Have you scored a college scholarship? Congratulations! Earning a scholarship or grant is more than a great way to pay for college — it’s also a reward for your all your hard work. But now what? Most students focus on earning scholarships, but keeping them is just as important. You’re putting in a lot of effort, so don’t let it go to waste.

Many scholarships are renewable, meaning they allow you to reapply or re-qualify for the same money year after year — as long as you maintain the organization’s requirements. Want to make sure you remain in control of your award and make college affordable? If so, follow the tips below to ensure you’re a good steward of your scholarship.

1. Take a Certain Number of Classes

Most scholarships require you to be enrolled in college full time to maintain eligibility. The number of classes needed to fill your schedule will depend on the school. A complete load is typically 12 credit hours.

Did you apply for a scholarship with a particular major in mind? If you want to switch, it could affect your funding. Always check the conditions of your award before you make any major changes to your education. If you decide a major switch is a must, start looking for different scholarships.

2. Don’t Misuse Scholarship Funds

If you win a scholarship, it will come with stipulations on what you can use the money for. Mainly, it will go toward tuition payments. Some organizations allow you to use the funds for books, supplies, housing and more. It’s essential to read the rules before you spend any money.

Use the funds for only what the scholarship explicitly allows, or else you could lose it all. If you’re unsure, don’t be afraid to ask. Some organizations will require you to send along reports with receipts.

3. Keep Your Grades Up

One of the first rules you’re likely to see on a conditional scholarship is a minimum GPA, such as a 3.0 or higher. It’s vital to stay on top of your studies and ensure your grades are satisfactory. If they take a nosedive, consider talking with an on-campus tutor or asking your professor for extra credit assignments.

High grades, especially when combined with a scholarship, can open additional educational opportunities critical to achieving your career goals. After all, a good education allows you to invest in your future and improve your career satisfaction. A proactive person has their future mapped out, even when they’re still knocking out gen-eds.

4. Avoid Breaking the Rules

It’s common sense, but it’s worth saying — don’t break the rules. This applies to both laws and school regulations. If you get caught drinking underage, using illegal substances or driving under the influence, you can face serious consequences. Plus, you’ll likely lose your scholarship and pay more for your college tuition.

Seemingly small infractions can result in lost money. Plagiarism or cheating could cost you. Be careful of what you post online and on social media, as you now represent an organization. If you win a scholarship, don’t risk it. Remember, whoever gave you the money has the power to take it back.

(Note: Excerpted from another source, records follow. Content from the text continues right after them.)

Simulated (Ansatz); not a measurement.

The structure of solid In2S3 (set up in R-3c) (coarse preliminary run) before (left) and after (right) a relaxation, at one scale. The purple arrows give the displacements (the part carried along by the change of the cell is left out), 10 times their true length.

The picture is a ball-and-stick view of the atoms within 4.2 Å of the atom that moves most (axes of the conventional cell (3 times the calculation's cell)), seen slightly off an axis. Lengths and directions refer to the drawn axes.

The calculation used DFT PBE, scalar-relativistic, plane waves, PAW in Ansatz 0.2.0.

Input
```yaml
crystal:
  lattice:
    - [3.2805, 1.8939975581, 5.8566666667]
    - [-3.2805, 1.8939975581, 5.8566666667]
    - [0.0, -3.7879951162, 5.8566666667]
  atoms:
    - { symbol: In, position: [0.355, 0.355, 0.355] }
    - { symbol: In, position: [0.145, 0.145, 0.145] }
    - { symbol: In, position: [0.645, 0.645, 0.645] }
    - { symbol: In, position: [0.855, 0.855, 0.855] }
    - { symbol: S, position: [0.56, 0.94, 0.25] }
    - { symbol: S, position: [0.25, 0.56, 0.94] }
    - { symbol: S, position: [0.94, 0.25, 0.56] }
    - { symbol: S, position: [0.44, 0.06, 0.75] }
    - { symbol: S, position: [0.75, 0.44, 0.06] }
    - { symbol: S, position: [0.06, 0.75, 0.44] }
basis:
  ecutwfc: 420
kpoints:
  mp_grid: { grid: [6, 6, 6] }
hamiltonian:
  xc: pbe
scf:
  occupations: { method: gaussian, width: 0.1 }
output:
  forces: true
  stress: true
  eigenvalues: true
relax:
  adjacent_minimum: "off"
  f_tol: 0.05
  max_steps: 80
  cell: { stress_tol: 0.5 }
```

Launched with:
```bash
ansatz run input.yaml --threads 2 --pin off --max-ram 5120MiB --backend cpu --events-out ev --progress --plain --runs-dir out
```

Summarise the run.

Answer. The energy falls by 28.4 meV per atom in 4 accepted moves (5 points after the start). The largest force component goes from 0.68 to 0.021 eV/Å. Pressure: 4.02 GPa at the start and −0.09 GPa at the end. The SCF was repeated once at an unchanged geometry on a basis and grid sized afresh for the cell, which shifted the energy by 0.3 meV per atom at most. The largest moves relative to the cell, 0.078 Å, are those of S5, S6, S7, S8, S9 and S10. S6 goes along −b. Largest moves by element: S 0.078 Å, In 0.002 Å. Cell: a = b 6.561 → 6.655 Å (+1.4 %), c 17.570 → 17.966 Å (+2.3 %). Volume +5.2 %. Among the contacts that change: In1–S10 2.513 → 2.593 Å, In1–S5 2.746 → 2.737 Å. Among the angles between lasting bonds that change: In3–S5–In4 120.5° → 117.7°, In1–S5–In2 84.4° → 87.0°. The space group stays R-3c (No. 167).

5. Participate in a Specific Activity

Some scholarships are activity- or group-based. Did you get money for being an excellent soccer player? Perhaps you have a knack for pottery or jewelry-making. Often, your scholarship is dependent on your continuing participation. If you decide you no longer want to play on a field or work with clay, you might lose your funding.

If a circumstance occurs where you can no longer participate in your chosen activity, reach out to the scholarship organization. For example, say you’re a soccer player who breaks a leg. You may need to take a semester off school. However, the organization may be willing to reinstate your scholarship once you restart.

6. Learn About Service Requirements

Some scholarships are service-based. In exchange for the funds, the organizations want you to volunteer in community projects. In 2015, nearly 25% of college students contributed their time to community groups. Read through your award’s requirements. You may need to perform a set number of hours or work with a specific project.

Don’t look at volunteering as a requirement — instead, consider it a privilege. Without a scholarship, many students wouldn’t be able to give their time to a good cause — but scholarships open new opportunities and allow you to give back to the community. Volunteer work will help you pay it forward, provide you with real-life experience, enhance your communication skills and add to your resume.

7. Communicate Your Successes

What have you learned from your college experience? Perhaps you worked with a community-based project, volunteered abroad or took your school’s soccer league to nationals. The scholarship organization wants to hear what you’ve done. It also wants to see how you’ve grown and developed.

To show your efforts and successes, think about preparing a presentation or writing a reflective paper. Talk about your college experience, what you’ve learned and how the scholarship was able to help you work toward your dreams. Did you face any challenges in the semester? Include obstacles that appeared and how you overcame them.

8. Send a Progress Report

You might not need to write a paper or give a presentation, but most scholarship organizations want periodic reports on your progress. This report will ensure you’re up-to-date on all requirements, whether it’s a standard GPA or class load.

End-of-year updates are a great way to show your sincere appreciation to donors. A report is your opportunity to offer your heartfelt thanks. Donors want confirmation they selected the right candidate for the reward — give it to them.

Hitting the Mark

If you earned a college scholarship, you’re well on your way to graduating debt-free. To get the most out of your award, ensure you read about conditional and renewable requirements, such as community service hours or regular progress reports. Remember, you’re in control of your scholarship and your education. Stay on top of it, and you’ll see more than money for college — you’ll see success.